The US automaker joined companies expressing concern that economic turmoil in Venezuela and Argentina could spell trouble for 2014 profits.

Consumer prices jumped more than 50 % last year in Venezuela and private analysts say inflation reached 25 % in 2013 in Argentina, fuelled by weakening currencies in both countries that have rattled global financial markets.

The high inflation in Argentina and Venezuela, along with concern about how the two countries’ governments will try to steady their economies has Ford rethinking its annual forecasts for South America. Ford’s financial outlook first presented six weeks ago called for the company to repeat 2013’s performance in South America, when it lost $34 million before taxes, compared with a profit of $213 million in 2012. Ford’s fourth-quarter losses in South America ballooned to $126 million.

“Since December, we’re more concerned,” about company performance in South America, Ford Chief Financial Officer Bob Shanks told reporters as the company reported an overall annual pretax profit of $8.57 billion.

Shanks said the company is poised to respond in “real time” to the changing economic landscape in both Venezuela and Argentina.

GM’s newly installed Chief Financial Officer Chuck Stevens recently said that GM’s South American operations had a second straight profitable year in 2013, but also said that continued volatility in Argentina and Venezuela present financial risk. More details may emerge with GM reports earnings next week.

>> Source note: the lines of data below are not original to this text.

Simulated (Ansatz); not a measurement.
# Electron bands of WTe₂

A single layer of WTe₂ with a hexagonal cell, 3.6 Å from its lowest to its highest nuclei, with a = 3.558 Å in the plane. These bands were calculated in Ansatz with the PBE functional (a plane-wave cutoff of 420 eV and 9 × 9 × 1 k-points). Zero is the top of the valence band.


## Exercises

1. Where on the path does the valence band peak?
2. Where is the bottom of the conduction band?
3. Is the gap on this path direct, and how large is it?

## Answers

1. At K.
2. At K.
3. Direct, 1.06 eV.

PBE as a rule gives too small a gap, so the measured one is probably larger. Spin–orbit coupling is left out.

The exchange rate on the black market is nearly twice the official exchange rate, said Guido Vildozo, IHS Automotive analyst based in Massachusetts. This led to people selling dollars on the black market and then buying cars at the official exchange rate, “an investment in a durable goods that will maintain its value even if currency inflation continues,” said Vildozo.

This led to a short-term gain for Ford and other automakers in the Argentine market last year, but Shanks said that the company hopes that the government institutes longer-term changes that while biting into new vehicle sales will make more sense for consumers and the companies that sell to them.